I owe everything to theatre, says Sherni actor Sampa Mandal


“To portray the emotions of a character effectively, it is important to understand her back story. The same may not show in the expressions, but the actor must live with it to do complete justice. And that is where theatre training comes in,” says actor Sampa Mandal, who was recently seen in the movie ‘Sherni as Jyoti, the tribal woman.

A pass-out of Capital’s National School of Drama (NSD), Mandal, who was also seen in the film ‘Sonchiriya’, ‘Maxim Gorky’s Mother’ (Bengali) and the web-series ‘All About Section 377’, stresses that not only has theatre fine-tuned her as an actor but has also been instrumental in shaping her as a person. “It has developed my thinking, and instincts. The art form teaches you how to ‘build’ a character. Rest is all about effective presentation.”

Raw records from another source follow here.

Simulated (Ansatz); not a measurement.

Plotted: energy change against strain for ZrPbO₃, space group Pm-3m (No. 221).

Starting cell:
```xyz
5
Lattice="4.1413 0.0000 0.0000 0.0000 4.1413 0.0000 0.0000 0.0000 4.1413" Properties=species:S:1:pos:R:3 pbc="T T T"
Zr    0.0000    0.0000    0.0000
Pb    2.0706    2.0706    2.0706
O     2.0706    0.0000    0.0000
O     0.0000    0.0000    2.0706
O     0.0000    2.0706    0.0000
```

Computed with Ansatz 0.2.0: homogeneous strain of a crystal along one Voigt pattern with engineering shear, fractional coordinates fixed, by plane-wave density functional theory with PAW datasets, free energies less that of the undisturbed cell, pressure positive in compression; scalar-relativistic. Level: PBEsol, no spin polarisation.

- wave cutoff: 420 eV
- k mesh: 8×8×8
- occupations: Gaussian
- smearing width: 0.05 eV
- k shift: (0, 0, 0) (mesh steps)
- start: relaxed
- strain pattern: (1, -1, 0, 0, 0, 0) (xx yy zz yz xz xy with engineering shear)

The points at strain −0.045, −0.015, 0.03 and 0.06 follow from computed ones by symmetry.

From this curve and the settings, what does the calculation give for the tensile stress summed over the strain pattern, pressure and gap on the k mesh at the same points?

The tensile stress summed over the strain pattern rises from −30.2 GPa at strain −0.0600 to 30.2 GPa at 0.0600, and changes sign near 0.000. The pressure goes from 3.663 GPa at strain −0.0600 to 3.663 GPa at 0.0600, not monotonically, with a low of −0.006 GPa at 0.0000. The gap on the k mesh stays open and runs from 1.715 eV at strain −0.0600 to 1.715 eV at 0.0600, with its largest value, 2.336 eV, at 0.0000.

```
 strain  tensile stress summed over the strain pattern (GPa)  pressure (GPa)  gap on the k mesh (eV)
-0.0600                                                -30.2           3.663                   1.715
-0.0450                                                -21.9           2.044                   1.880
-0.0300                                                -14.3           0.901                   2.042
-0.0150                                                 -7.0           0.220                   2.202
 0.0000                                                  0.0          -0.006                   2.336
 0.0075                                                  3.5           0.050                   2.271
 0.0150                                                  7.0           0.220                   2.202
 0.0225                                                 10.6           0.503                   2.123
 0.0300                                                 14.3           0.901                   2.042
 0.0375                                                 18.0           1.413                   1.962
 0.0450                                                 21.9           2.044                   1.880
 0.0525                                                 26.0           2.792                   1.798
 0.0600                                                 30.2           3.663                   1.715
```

Her stage to screen journey started when in the year 2018 she received a call to audition for ‘Sonchiriya’ and was selected. “There were plenty of juniors vying for this role as well. But luckily, I was selected. That was the beginning.”

Then a year later, her friend Aditi Singh called her and told her about the character in ‘Sherni’. “She felt it was a tremendous character which she would love to play herself, but might not make the cut. Singh felt I fitted the bill. They sent over the script. And I gave the audition. Considering there was no reply for more than a month , I thought I didn’t make it. So, there was no following up on my part. After nearly two months, I got a call and was asked to send the audition again. This time I was told that I had made it.”

For someone who has always wanted to play well-etched and powerful characters across mediums — theatre, television and cinema, she feels lucky that only such roles have come her way. “Just the kind of roles that stay with the audiences long after the last scene is over. What is paramount in my scheme of things is that I do complete justice to them.”

Mandal feels that the advent of digital platforms have empowered actors and opened never-before opportunities. “Not just the quality and quantity of work around, look at the number of viewers. Which other medium gets you that? What is also exciting is that people are experimenting as there is no pressure of the box-office. People are ready to follow their creative instincts, adopt different story-telling techniques and are willing to explore uncharted territories. Interestingly, even small-budget projects now have a platform.”

The actor feels that the country can definitely do with more theatre repertories as they provide a financial net to actors. “Personally, I owe a lot to the NSD repertory far as the security of a fixed salary coming in is concerned. There should be more of them, but having one in each state can mean less competition among actors. Currently, actors from across the country compete for a few seats at the NSD repertory.”

Clear that for her theatre comes before cinema as that is where she started off her career, Mandal adds, “I owe everything to theatre and without it would not be where I am today. My life was different when I was in Kolkata — just a regular one. Theatre introduced me to a whole new world with an array of possibilities — and not just professional,” she concludes.